The ex-supervisor of elections is expected to testify today in the hearing to determine whether she'll get her job back.


Testimony in Miriam Oliphant's Florida Senate trial Thursday centered on the chaotic September 2002 primary election and a budget crisis while she was Broward elections supervisor.

Lawyers for Gov. Jeb Bush rested their Broward County phase of the case against Oliphant after three hours of testimony by Pat Nesbit, the head of poll workers. They expect to call more witnesses next week when the trial moves to Tallahassee.

Meanwhile, County Commissioner John Rodstrom Jr. gave testimony that may have helped Oliphant's cause.

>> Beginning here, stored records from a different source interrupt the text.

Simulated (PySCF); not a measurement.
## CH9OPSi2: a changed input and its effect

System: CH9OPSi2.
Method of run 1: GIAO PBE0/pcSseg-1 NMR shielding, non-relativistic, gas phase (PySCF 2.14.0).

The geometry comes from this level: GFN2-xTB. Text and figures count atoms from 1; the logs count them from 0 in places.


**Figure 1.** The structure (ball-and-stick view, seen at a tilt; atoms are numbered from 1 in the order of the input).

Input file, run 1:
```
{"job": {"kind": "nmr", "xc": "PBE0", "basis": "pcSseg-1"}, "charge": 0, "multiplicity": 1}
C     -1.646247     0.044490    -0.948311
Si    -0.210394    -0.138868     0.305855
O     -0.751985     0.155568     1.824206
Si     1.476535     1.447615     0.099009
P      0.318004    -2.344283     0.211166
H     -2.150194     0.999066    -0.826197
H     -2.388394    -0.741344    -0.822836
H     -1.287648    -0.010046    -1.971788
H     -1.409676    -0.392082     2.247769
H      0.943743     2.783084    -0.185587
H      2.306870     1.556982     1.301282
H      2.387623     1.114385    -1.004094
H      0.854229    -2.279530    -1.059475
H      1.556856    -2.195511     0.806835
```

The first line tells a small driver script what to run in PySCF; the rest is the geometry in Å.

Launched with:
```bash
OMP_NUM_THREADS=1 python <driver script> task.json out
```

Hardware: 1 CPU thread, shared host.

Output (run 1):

Nesbit, who was fired by Oliphant only to be rehired after Brenda Snipes replaced the suspended election chief, testified that she got word at 3:30 p.m. on Sept. 10, 2002, that the governor had ordered polls to remain open until 9 p.m.

But, she said, she was told by Rick Riley, a spokesman Oliphant had hired, not to alert poll clerks of the governor's order until he and Oliphant prepared a statement.

That didn't happen until 6 p.m., leaving too little time to inform roughly 500 polling places by the only means available individual phone calls. Consequently, many polling places closed early.

On the witness stand Thursday afternoon, Riley said he never told Nesbit not to contact the poll clerks.

Other testimony on the fourth day of the two-week trial came from Rodstrom and Ken Lieberman, an accountant for Oliphant's office.

Rodstrom told Oliphant's attorney, Henry Hunter, that Oliphant's $900,000 budget deficit was not all her fault.

''There were a number of things that caused a chaotic situation,'' Rodstrom said, citing expensive electronic voting machines and the addition of new precincts.

''The voting machines were more costly to operate than we originally thought,'' he said. ``The commission didn't figure on the additional expenses.''

On cross-examination by Bush's lawyers, Rodstrom acknowledged that Oliphant spent money in other areas that went beyond her budget.

In 2002, Oliphant hired 10 people to work on voter-outreach programs when her budget only allotted two employees for outreach, Rodstrom said.

Hunter said he subpoenaed other county commissioners, but they did not respond. He declined to say who they were.

Thursday's testimony mirrored accounts from earlier in the week.

Lawyers for Bush focused on Oliphant's budget mismanagement and the dozens of polling places that opened late or closed early during the September 2002 primary. Meanwhile, Oliphant's attorney guided witnesses through testimony that characterized her as a competent, passionate supervisor.

Bush suspended Oliphant without pay in November, saying she had grossly mismanaged the election office since being elected to the post in January 2001.

Steve Kahn, the Senate's general counsel, is presiding over the hearing and will recommend to the Senate about whether to reinstate Oliphant.